Q: Where does bullying fit within this framework?
James Brown: Bullying creates environments students wish to avoid, drastically affecting their willingness and ability to engage in school activities consistently. Bullying involves intentional harm, a power imbalance, and repeated occurrences or credible threats.

Bullying behaviors should be viewed as indicators of potential mental health issues rather than merely disciplinary problems. Bullies often exhibit signs of deeper psychological distress, including a higher likelihood of future antisocial behavior, criminality, and interpersonal relationship struggles.
Q: What are the downstream effects of absenteeism on individuals and society?
James Brown: The social impact is profound—students disengaged from school are more likely to engage in daytime crime, experience future delinquency, and struggle with employment. Economically, absenteeism results in billions of dollars in lost productivity due to diminished workforce readiness and ongoing mental health challenges carried into adulthood by both victims and bullies.
Carolyn Gentle-Genitty: When children miss school, they lose more than just classroom instruction—they lose access to vital resources such as healthcare, mental health support, nutrition, and safe spaces for socialization. This separation of care from education leaves students vulnerable and compromises their developmental trajectory, ultimately undermining economic growth and societal cohesion.
In the long run, as James alludes to, absenteeism erodes the talent pipeline essential for economic stability and innovation. If children do not receive the consistent care and education they need, the nation’s capacity to compete economically and maintain healthy communities diminishes. It is critically important to address absenteeism comprehensively, not merely as an educational concern, but as a fundamental national economic and societal imperative.
Q: What effective interventions have you found?
Carolyn Gentle-Genitty: In Indiana, we've implemented evidence-based interventions and socio-emotional support through partnerships like the Fight for Life Foundation. Advanced analytics identified peer relationships as a crucial predictor of absenteeism, allowing targeted, supportive interventions that significantly reduced absences.

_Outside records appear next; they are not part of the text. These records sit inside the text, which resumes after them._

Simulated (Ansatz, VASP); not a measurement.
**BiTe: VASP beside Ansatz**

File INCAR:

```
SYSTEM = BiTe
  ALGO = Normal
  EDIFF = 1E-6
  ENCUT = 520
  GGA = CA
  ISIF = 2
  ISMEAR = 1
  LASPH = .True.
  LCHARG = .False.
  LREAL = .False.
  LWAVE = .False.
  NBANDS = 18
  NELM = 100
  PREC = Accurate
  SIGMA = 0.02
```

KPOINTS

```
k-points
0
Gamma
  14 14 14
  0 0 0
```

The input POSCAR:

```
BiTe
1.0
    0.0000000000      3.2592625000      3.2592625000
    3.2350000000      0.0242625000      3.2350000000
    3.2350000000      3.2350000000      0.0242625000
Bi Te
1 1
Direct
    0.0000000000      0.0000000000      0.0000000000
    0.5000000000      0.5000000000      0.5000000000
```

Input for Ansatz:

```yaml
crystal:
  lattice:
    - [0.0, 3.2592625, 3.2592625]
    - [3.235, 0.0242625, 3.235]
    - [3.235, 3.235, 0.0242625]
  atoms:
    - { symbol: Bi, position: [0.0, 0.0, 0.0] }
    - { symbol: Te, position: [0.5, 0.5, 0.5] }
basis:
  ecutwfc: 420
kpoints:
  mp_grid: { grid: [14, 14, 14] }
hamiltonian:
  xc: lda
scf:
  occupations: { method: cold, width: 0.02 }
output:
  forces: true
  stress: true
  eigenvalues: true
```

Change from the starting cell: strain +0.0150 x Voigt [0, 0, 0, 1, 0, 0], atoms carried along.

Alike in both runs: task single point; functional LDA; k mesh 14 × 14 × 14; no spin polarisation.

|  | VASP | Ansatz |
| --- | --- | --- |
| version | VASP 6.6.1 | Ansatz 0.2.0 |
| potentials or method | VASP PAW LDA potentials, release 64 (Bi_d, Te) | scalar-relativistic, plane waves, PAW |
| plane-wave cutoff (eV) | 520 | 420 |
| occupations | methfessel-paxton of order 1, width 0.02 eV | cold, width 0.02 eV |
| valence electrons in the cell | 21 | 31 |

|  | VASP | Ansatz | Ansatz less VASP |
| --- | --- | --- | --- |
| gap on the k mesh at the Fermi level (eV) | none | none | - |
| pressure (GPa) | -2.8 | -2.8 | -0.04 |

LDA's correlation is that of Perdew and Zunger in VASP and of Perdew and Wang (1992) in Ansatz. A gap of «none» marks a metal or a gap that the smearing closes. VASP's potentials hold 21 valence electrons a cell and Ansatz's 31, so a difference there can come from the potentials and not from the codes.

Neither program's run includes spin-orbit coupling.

James Brown: We've also seen success with collaborative strategies involving students, parents, teachers, and mental health professionals. The Responsibility Thinking Process is particularly effective, helping students identified as bullies understand the emotional consequences of their actions, encouraging empathy and behavioral change.

Q: How important is family involvement in addressing absenteeism?
Carolyn Gentle-Genitty: Our collaborative research strongly indicates that family stability is the leading measure of success for student attendance. When students have a consistent and stable set of caregivers guiding their development within a single household, we see a significant reduction—or nearly complete disappearance—in attendance issues. The conference aims to solidify family stability as our common measurement goal, helping everyone move together towards clearly defined outcomes.
James Brown: Parents of both victims and bullies must be engaged to address underlying issues effectively. Viewing bullying as an opportunity for socio-emotional growth rather than merely a disciplinary matter can profoundly impact student behavior and attendance outcomes.
Q: What outcomes do you expect from the Attendance USA Conference?
Carolyn Gentle-Genitty: This conference is important to frame our direction clearly. It’s not just a conference; it's really the launch of something historical. The goal of Attendance USA is to create the first entity that brings scholars, practitioners, and partners together, providing a unified voice and cohesive understanding of attendance issues domestically. The conference aims to unify the voice of researchers, practitioners, and policymakers across the U.S.
A tangible outcome of the conference will be a manifesto on attendance and absenteeism. This document will outline key practices and recommended actions for individuals working in this field. We have gathered scholars, researchers, and practitioners from across the U.S. who will collectively contribute to crafting this manifesto, to be shared publicly on May 21.